As cold as it was Wednesday — I don't plan on stepping outside even for a minute, by the way, after getting a taste of what was to come on Tuesday night — my memory tells me I've lived through even colder moments.

Growing up in Grand Forks, N.D., provided several moments that are contenders for the top honor, including attending an outdoor UND football playoff game in December that still rattles my bones. But the extreme of the extreme came back in 2004, when I pitched the idea of going up to the Iron Range to experience what many told me was the best boys' hockey rivalry in the state: Grand Rapids vs. Greenway. Plenty of rivalries claim this distinction, but there's something about two smallish neighboring towns that nudged me up there.

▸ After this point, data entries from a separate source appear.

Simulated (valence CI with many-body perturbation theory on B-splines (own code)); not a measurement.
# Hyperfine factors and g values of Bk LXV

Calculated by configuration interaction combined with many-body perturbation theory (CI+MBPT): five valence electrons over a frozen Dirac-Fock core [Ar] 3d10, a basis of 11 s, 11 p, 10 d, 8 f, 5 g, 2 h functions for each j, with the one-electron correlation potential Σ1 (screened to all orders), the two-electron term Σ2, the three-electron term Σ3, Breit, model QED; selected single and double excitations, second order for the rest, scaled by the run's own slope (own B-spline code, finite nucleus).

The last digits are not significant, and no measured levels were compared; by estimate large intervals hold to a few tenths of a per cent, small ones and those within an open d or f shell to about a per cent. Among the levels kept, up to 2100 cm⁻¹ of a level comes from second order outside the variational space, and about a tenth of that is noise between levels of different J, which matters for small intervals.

Looking back in the Star Tribune archives at the story I wrote, it turns out that the game I went up there to cover as part of the reporting was on Jan. 30, 2004 — exactly 15 years ago. Temperatures reached 30 below, and school was canceled Thursday and Friday. But the game? They played.

Here, then, is the story that ran back then:

Mother Nature tried her best, but she should know better by now.

On Thursday and Friday, two of the coldest days in a decade in
one of the coldest parts of the state, classes were canceled at
Grand Rapids and Greenway (of Coleraine) high schools. Temperatures dipped to minus-30 (without the wind chill) and weather forecasts warned against exposed flesh. Cars made noises like wounded animals, if they started at all.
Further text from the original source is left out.